EUGENE SHEPPARD, Brandeis University
Sheppard is associate professor of Modern Jewish History and Thought at Brandeis University in the Department of Near Eastern and Judaic Studies. He serves as the associate director of the Tauber Institute for the Study of European Jewry at Brandeis University and has served as visiting assistant professor at Harvard University. He is most interested in modern German Jewish thought and the influence of European Jewish refugees on public life and academia in the United States. His recent publications include Leo Strauss and Politics of Exile: The Making of A Political Philosopher (2006), The Early Leo Strauss (co-edited with P. Bouretz, forthcoming) and Babylon and Jerusalem: Engaging the Thought and Legacy of Simon Rawidowicz (co-edited with D. Myers, forthcoming). Sheppard is managing co-editor, with Samuel Moyn, of the Brandeis Library of Modern Jewish Thought published by Brandeis University Press.

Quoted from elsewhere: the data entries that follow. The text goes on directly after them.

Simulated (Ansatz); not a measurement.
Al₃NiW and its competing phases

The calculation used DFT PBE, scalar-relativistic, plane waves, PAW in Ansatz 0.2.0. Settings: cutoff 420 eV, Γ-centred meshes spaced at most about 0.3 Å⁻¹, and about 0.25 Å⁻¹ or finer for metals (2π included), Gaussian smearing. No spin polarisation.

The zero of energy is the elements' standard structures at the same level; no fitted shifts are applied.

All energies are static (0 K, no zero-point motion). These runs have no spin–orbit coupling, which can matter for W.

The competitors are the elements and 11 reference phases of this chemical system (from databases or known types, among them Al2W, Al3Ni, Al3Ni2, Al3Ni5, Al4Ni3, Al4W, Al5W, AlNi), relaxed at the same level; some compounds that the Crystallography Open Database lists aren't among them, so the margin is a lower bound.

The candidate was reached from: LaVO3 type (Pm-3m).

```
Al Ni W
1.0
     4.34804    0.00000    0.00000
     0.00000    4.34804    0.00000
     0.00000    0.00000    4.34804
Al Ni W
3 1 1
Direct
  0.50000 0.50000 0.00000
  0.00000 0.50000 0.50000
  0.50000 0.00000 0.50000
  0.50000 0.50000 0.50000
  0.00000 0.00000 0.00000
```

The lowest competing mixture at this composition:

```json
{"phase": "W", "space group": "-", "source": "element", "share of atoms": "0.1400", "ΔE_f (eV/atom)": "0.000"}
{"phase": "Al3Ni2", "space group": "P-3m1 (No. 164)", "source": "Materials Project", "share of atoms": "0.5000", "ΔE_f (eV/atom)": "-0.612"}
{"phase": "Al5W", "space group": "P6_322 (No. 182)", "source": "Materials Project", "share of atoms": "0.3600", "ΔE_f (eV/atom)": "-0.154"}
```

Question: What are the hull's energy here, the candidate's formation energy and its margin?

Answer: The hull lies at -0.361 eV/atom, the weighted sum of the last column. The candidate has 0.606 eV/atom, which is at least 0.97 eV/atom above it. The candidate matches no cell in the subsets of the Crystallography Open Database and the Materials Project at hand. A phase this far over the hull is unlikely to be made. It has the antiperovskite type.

KHALIL SHIKAKI, Brandeis University
Shikaki is a senior fellow at the Crown Center for Middle East Studies at Brandeis University and director of the Palestinian Center for Policy and Survey Research in Ramallah since 2000. Having conducted more than one hundred and fifty polls among Palestinians in the West Bank and Gaza Strip since 1993, he is considered a world-renowned expert on Palestinian public opinion. Since 2000, he has conducted more than 30 joint surveys of Palestinian and Israeli attitudes with Yaacov Shamir from the Hebrew University. A widely published author, he has taught at Birzeit University, An-Najah National University, the University of Wisconsin in Milwaukee, the University of South Florida, and was a visiting fellow at the Brookings Institution in Washington DC. His publications include Palestinian and Israeli Public Opinion: The Public Imperative During the Second Intifada with Yaacov Shamir, Indiana University Press, 2010; Middle East Brief 39: "The Obama Presidency and the Palestinian-Israeli Conflict" co-authored with Shai Feldman (Crown Center 2008), Palestinian Public Opinion and the Peace Process: Long Term Trends and Policy Implications (Washington DC: United States Institute of Peace, 2005), and “The Future of Palestine,” Foreign Affairs (November-December 2004).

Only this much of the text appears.